Meanwhile, our vicar had also been encouraging, and the Anglican Sunday school leader, though somewhat uncomprehending of our weird behaviour, proved supportive too. During half­term holidays when the Catholic Sunday school did not meet, we returned to the Anglican church and the children were considered as still on the books. They were invited as a matter of course to parties and outings, which we appreciated. But some members of the congregation, particularly "part­time" ones, seemed not to realise that we were not there any more ­somewhat depressing! We felt guilty about one of Laura's friends, whose parents were not regular attenders, leaving the Sunday school because she was not there . . . I have to admit to finding the Anglican church service, when we went, as monotonous as ever, and really appreciated the family liturgy of Sunday morning mass week by week, with plenty of children's participation and more meaningful music. But regular informal services were starting up on Sunday evenings at the village church, which was encouraging, and meant we could all still feel part of the Anglican community. 
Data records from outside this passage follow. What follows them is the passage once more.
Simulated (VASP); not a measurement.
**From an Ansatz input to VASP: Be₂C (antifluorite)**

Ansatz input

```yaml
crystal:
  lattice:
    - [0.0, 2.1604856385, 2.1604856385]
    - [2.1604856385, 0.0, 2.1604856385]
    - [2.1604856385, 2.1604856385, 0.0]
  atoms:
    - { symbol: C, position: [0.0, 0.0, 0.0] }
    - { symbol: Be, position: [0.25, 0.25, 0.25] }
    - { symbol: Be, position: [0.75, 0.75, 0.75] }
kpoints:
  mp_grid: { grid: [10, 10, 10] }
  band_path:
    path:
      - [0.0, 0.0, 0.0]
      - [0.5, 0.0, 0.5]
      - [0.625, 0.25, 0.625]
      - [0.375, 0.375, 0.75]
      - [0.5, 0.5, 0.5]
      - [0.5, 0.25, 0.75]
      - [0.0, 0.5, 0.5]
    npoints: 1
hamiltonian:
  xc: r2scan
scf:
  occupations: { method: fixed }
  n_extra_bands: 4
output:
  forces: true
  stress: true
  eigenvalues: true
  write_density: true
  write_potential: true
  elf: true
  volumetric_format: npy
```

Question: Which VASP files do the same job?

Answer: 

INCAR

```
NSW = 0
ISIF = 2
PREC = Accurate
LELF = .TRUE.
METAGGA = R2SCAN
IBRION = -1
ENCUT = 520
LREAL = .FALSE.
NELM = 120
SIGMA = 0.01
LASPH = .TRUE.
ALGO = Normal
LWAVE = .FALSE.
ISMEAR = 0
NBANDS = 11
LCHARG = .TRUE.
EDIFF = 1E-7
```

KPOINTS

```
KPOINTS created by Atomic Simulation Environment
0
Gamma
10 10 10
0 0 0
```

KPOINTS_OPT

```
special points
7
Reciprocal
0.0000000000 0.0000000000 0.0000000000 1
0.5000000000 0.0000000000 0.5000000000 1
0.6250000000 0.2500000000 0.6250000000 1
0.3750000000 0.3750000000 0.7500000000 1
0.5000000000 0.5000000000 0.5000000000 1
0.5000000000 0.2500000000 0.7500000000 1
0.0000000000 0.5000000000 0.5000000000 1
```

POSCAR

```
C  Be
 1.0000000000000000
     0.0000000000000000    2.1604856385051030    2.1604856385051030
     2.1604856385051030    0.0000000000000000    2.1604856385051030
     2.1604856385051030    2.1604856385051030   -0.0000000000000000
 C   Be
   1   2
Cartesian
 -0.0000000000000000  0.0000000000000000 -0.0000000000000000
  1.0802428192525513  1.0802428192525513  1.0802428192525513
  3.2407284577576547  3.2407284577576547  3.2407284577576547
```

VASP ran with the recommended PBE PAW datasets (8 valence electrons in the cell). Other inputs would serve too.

Our priest holds a series of evening meetings for parents of First Communion children. The first two or three were about the first part of the children's course which dealt with Reconciliation, not the easiest aspect to start with! But we were pleasantly surprised to find, when we got to know people a little more, that Richard was accepted well, in a fairly large group of Catholic parents of all shades of belief. Group discussion made us as a couple talk about subjects which in the rush of family life we had not broached for years. As a Catholic, I had to confront my own doubts and lapses, particularly in relation to Confession, while trying to pass on my faith to the children, and this caused a lot of heart-searching. 

The question of sharing communion 

It was while attending these meetings, only a few weeks before the First Communion mass, that we had a real problem. We had asked our priest if, unlike the usual Sunday practice at our church, the children could receive communion under both kinds on this special occasion. He thought this would be "impractical", but he asked the other parents what they thought. Most thought it was a wonderful idea and, more than that, several mothers expressed their (non­Catholic) husband's desire to receive with the family at the same time. At the next meeting, our priest carefully explained what the Church's rules were, and equally clearly and compassionately explained what "some people" (us) felt about shared communion. He ended by saying that each person should decide prayerfully how he or she should in conscience act, but that he felt shared communion was not right. As far as receiving under both kinds was concerned, he was willing to ask the children what they wanted to do. It had become clear that most parents thought their children would wish to receive both bread and wine. 

The request for non­Catholic husbands to receive communion and our priest's explanation of the rules made Richard feel very uncomfortable. Inevitably perhaps, what the priest was saying to us as a couple was at odds with his public statements, and it was unclear how far he actually approved of Richard receiving communion. A further issue was whether Richard, having made himself known as an Anglican in the discussions, would cause problems within the congregation if he received communion in such a public way when other non­Catholic parents had been told fairly explicitly not to do so. Communion under both kinds, which we had deeply wanted, would obviously make him more visible. 

I found myself unable to share Richard's worries, which gave rise to much discussion. However, we worked through these doubts in prayer during the week. Richard came to feel that he could comfortably receive communion after all and, united again, we were able to talk to the children's godparents, mostly interchurch couples, about our priest's position and how we felt. 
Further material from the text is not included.